Another aspect I like a lot about Sheats-Goldstein Residence is the fact that I think one would feel comfortable and great there both alone and with a crowd. This is very difficult to achieve!
How do you think this can happen?
I would say that such a place or space needs moments of exposure as well as moments of protection. In a rather big space with freedom to move, one might easily feel lost or have difficulties to find a place where to sit. Usually we like to sit where we feel save, close to a solid element like a column, a wall or a ceiling, and rather in the dark. In that way we might be less seen or surprised. And we like to have an open view towards a point of interest. The opposite is the stage, where we get attention and attack or seduce. In this aspect we are very much alike animals, for different actions we instinctively chose different spatial conditions.
Sheats-Goldstein Residence is one single space with an extremely well balanced variety of all possible spatial conditions. And still, it’s not just a collection or a collage of many different things. It’s a basic idea, which in its consequence and virtuosity creates a oneness containing all these qualities. I think that John Lautner as well as Frank Lloyd Wright were both masters in designing such spaces.
If you compare FLW with Lautner, what similarities and differences do you see?
An obvious difference is that Wright’s buildings usually are very carefully designed into the landscape. Lautner’s buildings often relate brutally to the landscape, do not have any façade and look ugly from outside. They are less objects in a landscape but rather create new worlds within another one.
But both Wright and Lautner were definitely extremely inventive and radical, and both of them built a lot. In Frank Lloyd Wrights work one can see a development from rather classical ideas of space towards more and more totally independent creations. Lautner, having learned from Wright, started at a different point of course. His work, already quite early in his career, was absolutely free of any conventions or references.

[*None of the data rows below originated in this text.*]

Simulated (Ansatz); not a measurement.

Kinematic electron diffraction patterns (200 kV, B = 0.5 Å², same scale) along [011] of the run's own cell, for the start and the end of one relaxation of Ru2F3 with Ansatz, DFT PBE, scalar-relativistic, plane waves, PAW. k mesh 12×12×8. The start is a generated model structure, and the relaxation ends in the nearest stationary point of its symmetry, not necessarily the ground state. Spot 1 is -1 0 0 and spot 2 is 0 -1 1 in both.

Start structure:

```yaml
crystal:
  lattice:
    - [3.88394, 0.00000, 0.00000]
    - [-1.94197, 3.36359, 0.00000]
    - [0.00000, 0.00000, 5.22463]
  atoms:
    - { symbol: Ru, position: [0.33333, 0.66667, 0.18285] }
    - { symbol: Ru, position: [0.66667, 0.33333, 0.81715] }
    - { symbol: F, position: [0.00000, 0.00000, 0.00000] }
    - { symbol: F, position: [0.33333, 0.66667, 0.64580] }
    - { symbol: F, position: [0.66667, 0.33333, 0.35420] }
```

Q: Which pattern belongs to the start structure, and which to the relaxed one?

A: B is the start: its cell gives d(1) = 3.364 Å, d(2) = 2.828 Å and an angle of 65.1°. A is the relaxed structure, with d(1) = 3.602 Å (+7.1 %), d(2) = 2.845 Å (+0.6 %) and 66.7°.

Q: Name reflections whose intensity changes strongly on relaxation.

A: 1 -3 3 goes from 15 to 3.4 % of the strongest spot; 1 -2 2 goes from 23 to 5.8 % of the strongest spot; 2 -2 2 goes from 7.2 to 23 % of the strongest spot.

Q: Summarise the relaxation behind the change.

I would argue though that Wright’s houses are more elegant and cultivated than the ones designed by Lautner. At the same time, they are a bit more stubborn or formal. Even though I conceptually completely understand a hexagonal bed in a certain context, I once hardly managed to sleep in a house designed by him because I couldn’t figure out in which direction to lay myself down. I would have preferred a round bed, for example, with no direction. Lautner therefore was known for telling to his clients that he could deal with all of their requests, at least that is what I heard. One can read such an attitude in his buildings, and it seems that he really managed to strengthen the overall character and quality of his buildings by doing that, rather than compromising them. But both, Wright and Lautner, are definitely amongst the very best architects we have known.
From what you say, it doesn’t seem very intellectual, rather it’s a generous and playful response to the basic needs of a person.
Lautner’s buildings are not like a mathematical formula with only one correct result. His buildings are usually based on ideas - like for example the idea `the house is everything` - which causally determine some very clear criteria.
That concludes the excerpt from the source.